It’s been six days since I’ve posted, and five of the six were bad days. There have been times in the past when I couldn’t think of much to write about, but lately the problem has been that I had too much to say. I was afraid that if I began to write what I was thinking, the words would pour out of me so fast I wouldn’t be able to hold any of them back, even the ones I wouldn’t normally say in polite company.
Fortunately, I spent a wonderful Easter with my family, and that was enough to mellow me out a little bit. It was a resurrection of my spirit, in a way.
What had me so riled up was politics. I’m so invested in this presidential race that you’d think one of my children was running for office. I’ve spent hours and hours watching TV, trying to broaden my understanding of all the candidates’ points of view, and then more hours online, researching the truth behind all the “he said/she said” stuff. When I’ve seen inflammatory snippets of speeches, I’ve gone in search of text and videos to view those snippets in context, and I’ve been appalled that so many so-called “journalists” have been willing to pull a contentious word or phrase out of an otherwise sensible speech and leave it to stand out there on it’s own, a sound bite to stir controversy.
I understand about ratings. Even though it angers me to listen to certain reporters’ more unconscionable (read “twisted”) interpretations of a candidate’s actions or remarks, even though I think some of them take perverse pleasure in disseminating misinformation, I get it. In this day and age, newscasters are motivated more by the ratings than they are by the truth. Where’s Walter Cronkite when we need him?

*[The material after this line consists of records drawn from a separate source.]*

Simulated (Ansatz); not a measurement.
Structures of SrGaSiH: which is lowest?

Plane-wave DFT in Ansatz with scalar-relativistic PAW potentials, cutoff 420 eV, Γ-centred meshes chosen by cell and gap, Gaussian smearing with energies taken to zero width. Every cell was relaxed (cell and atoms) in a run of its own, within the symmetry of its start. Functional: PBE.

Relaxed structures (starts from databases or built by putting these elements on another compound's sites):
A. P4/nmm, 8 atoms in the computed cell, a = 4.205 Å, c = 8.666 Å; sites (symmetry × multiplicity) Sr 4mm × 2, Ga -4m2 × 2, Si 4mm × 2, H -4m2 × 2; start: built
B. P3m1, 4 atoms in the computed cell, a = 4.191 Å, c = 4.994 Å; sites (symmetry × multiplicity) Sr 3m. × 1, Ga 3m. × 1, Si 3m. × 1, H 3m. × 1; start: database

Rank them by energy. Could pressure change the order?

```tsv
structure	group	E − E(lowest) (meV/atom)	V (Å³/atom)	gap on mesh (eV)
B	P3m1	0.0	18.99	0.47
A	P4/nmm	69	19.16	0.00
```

That complaint notwithstanding, it wasn’t even biased news reporting that upset me so much last week. What really shook me was reading some of the online comments left on political websites by “average American” supporters of all three major candidates. I can’t recall the last time I’ve been exposed to so much vile, vitriolic language, so much hate speech, so much meanness, nastiness and, yes, ignorance.
Where do all these people come from? Do they live under rocks? I don’t want to know people who would write such hateful things, and it scares me to think people like that walk freely among us. It seems to me that if someone is bright enough to use a computer to spew hatred onto the Internet (much of it badly spelled, by the way), they ought to have sense enough to search out the whole story before they contaminate cyberspace with their animosity.
I’ll tell you what: I’m really glad to be an American. There’s never been anywhere else on earth I’ve wanted to live. But proud? Well, yeah, of course I’m proud – just not as proud as I used to be.
Somewhere along the way, our message has changed, a change that's even reflected in our music. In the early ‘80s, we listened to the radio and heard words like, “I’m proud to be an American where at least I know I’m free.” More recently, the attitude we’ve projected to the world has been, “We’ll put a boot in your a$$, it’s the American way.” When did that change happen, exactly?
I know there’s nothing “average” about my regular readers, but I need to hear from you. Please reassure me that the kind of hostility I've described is not representative of the “average” Americans you know.